Jun 7, 2021; Phoenix, Arizona, USA; Denver Nuggets center Nikola Jokic (15) and forward Aaron Gordon (50) react as they leave the game against the Phoenix Suns in the fourth quarter during game one in the second round of the 2021 NBA Playoffs at Phoenix Suns Arena. Mandatory Credit: Mark J. Rebilas-USA TODAY Sports

eWhen Nikola Jokic picked up a Flagrant 2 foul and walked out of Sunday’s Game 4 against the Phoenix Suns, it didn’t change the outcome of the series. The Denver Nuggets were already down 3-0 and on the verge of getting swept. But it was a disheartening ending for what might have been Jokic’s defining campaign — a season in which he played every game, averaged career-highs in most statistical categories, and won league MVP. His co-star, Jamal Murray, had to watch the playoffs from the sidelines in a sweatshirt.

There was a brief time this season in which the Nuggets were consensus Finals contenders. In the immediate stretch after the Nuggets acquired Aaron Gordon from the Orlando Magic, Denver won seven straight games, including wins over the Atlanta Hawks, Philadelphia 76ers, and Los Angeles Clippers. The Nuggets looked close to flawless.

Murray was hitting an All-Star level in the regular season as he built toward the playoffs. Gordon looked like a perfect fit with the Denver starting lineup, adding strong, versatile defense, aggressive offense, and a vertical threat for Jokic. The players around the stars, including Will Barton, Monte Morris, and Facundo Campazzo, played within their roles as auxiliary players. Michael Porter Jr. was figuring some things out on defense while shooting lights-out.

That was a time during which the Los Angeles Lakers were without both LeBron James and Anthony Davis due to injuries that ultimately ended their championship defense. The Clippers, Suns, and Utah Jazz made up the elite of the Western Conference, but none of them carried anything close to a Warriors-like inevitability. In fact, they each had their own distinct smells of fraudulence. The Nuggets looked like they might beat anyone.

For a moment, this might have been the year that the Nuggets finally broke through. It’s a franchise that has never been to The Finals and has barely had eras in which it was able to contend. Unlike its Rocky Mountain rival Utah, the Nuggets don’t have a place in NBA history as any kind of juggernaut. They exist in the realm of the Clippers, Minnesota Timberwolves, and Sacramento Kings — afterthoughts, with only brief bouts of contention and stardom.

A random second-round pick who turned into a legitimate franchise player has given them a direct route to relevance. Jokic turned into a player who could anchor a great team, proving it in the Nuggets’ bubble run to the conference finals and surprise elimination of the star-studded Clippers. Murray, the seventh overall pick in 2016, played like an All-NBA player in the bubble, erupting constantly.
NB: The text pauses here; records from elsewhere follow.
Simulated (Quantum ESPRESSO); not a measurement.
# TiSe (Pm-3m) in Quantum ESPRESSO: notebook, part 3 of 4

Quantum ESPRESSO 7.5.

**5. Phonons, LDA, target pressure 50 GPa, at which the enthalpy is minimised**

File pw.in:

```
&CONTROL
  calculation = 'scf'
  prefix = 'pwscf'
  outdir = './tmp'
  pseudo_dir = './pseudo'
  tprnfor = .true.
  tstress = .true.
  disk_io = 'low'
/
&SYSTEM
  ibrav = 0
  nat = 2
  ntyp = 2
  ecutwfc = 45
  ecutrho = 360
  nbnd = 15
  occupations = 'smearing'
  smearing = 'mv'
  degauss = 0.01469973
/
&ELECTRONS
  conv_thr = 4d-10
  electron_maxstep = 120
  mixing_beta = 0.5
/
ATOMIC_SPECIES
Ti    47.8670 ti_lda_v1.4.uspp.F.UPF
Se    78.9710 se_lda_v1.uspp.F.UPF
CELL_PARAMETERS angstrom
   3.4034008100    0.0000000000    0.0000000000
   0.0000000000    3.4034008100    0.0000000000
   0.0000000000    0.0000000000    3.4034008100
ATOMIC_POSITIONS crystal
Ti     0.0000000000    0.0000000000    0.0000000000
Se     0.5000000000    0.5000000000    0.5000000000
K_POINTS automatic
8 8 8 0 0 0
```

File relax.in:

The Nuggets had the star duo that could win them the West. Murray is the kind of player that any real championship contender needs in today’s game — the star who can beat any defense, get buckets from anywhere, and take clutch shots. Getting that player is immensely difficult. The lack of such a player has ended many a team’s playoff hopes.

The chemistry between Murray and Jokic meant that Denver never looked lost on offense. They always could go to Jokic in the post and let him play his two-man game with Murray, a maestro at hitting contested shots. Jokic kept the offense flowing with some of the best passing the league has ever seen, and Murray’s vision showed as he ran high volumes of pick-and-rolls and racked up assists in the playoffs.

The supporting cast was good enough. Porter, who was attacked constantly on defense in the bubble, tried harder and generally seemed to grow on that end. His shooting gave the Nuggets another deadly weapon against playoff defenses. Gordon was the perfect cutter for Jokic — an uber-athletic veteran who could elevate for dunks and use his size to punish smaller defenders.

After the Nuggets lost Game 4 of the Western Conference semifinals to the Suns, coach Mike Malone brought up the April 1 win over the Clippers. That game, he said, was a sign that his team could win it all. But it was just 11 days later that Murray tore his ACL, and all realistic hopes of a Nuggets championship run went out the window.

Jokic’s tour de force continued, and the Nuggets finished with the No. 3 seed in the league’s superior conference. Despite starter Will Barton missing significant time with a hamstring injury, Denver eliminated the volcanic Damian Lillard and his Portland Trail Blazers in the first round. Through it all, there was a universal sigh that the Nuggets didn’t have enough to really do it anymore.

The win over Portland led to the series against the Suns. This second-round series was never close. Chris Paul and Devin Booker were magnificent, and the Nuggets did not have counters. They were broken down. Jokic was forced to carry an immense load.

The role players all had to step into uncomfortable roles without Murray’s shot creation. Gordon, a subpar shooter, struggled mightily to score, and in the last three games against Phoenix, it seemed that the only way he could get a bucket was on a dish from Jokic. Porter was exposed again on defense, to the point that the Suns were taking turns putting him into screens and attacking him. Lingering back issues limited his shooting and led to bricky nights.

With PJ Dozier — a competent ball-handler and defensive weapon — sidelined for the playoffs, the Nuggets ran into depth problems around Jokic. Barton returned on a minutes restriction against the Suns, and put out a gutsy effort, but it’s difficult to expect Monte Morris, Facundo Campazzo, and Austin Rivers to replicate anything like Murray’s abilities.

The Suns put DeAndre Ayton on Jokic and stayed home on shooters, limiting Jokic to a scoring role. That didn’t prevent Jokic from gathering a 30-20-10 triple double in Game 3, but it did limit his ability to feed his teammates and dominate the game with his passing the way he did against the Clippers last year. The subpar shooting of Gordon and Campazzo complicated things further for Jokic, who could only do so much.

The Nuggets had an unmistakable Murray-sized hole in their offense. This Nuggets season will go down a massive disappointment, and an incredibly unlucky one. As this franchise knows very well, it is not easy to even be considered Finals contenders, much less actually make The Finals. Missing a chance to pull it off will hurt.

Murray is 24 and Jokic is 26. While Murray’s injury will stretch into next year, and it may be difficult to always expect a clean bill of health for Jokic, the Nuggets are still set long-term. It will be their mission to avenge a season that came so close to fulfilling everything that they’ve been waiting for.